On deck is the team championship, match play that begins on Tuesday, into which Heck will lead Stanford, one of eight teams advancing by virtue of its 10-under total, 15 strokes better than runner-up Duke. The others to advance are Oklahoma State, Mississippi, Texas, Auburn, Arizona and tournament host Arizona State.
On another warm desert day, Heck, who began the final round leading Stanford teammate Angelina Ye by one, shot a two-over par 74 and won by one over UCLA’s Emma Spitz. She completed 72 holes in eight-under 281. Spitz closed with a 68, while Ye shot a 71 and finished in third, two behind.

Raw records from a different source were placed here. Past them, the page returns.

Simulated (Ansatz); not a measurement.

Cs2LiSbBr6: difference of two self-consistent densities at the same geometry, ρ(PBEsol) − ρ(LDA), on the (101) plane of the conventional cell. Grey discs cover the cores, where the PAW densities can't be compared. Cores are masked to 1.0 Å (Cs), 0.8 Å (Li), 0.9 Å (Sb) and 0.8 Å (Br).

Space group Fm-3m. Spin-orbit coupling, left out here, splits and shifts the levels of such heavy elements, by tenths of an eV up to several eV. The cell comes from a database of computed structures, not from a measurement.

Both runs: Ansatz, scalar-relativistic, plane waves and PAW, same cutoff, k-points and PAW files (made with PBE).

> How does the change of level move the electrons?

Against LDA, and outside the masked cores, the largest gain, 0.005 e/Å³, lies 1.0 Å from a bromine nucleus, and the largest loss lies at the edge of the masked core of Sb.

Heck, who has swiftly risen to No. 6 in the World Amateur Golf Ranking and no doubt will climb higher in the next ranking, had a streak of 12 consecutive rounds in the 60s before a third-round 70 here. In her run-up to the NCAA Championship, she won the Fresno State Classic, the Pac 12, the one-day U.S. Open Collegiate at the Olympic Club outside San Francisco, the regional and now the NCAA. She had previously won the Gunrock Invitational.
Between that collegiate reign, she finished third in the Augusta National Women’s Amateur and qualified for her second U.S. Women’s Open, to be played at the Olympic Club in early next month.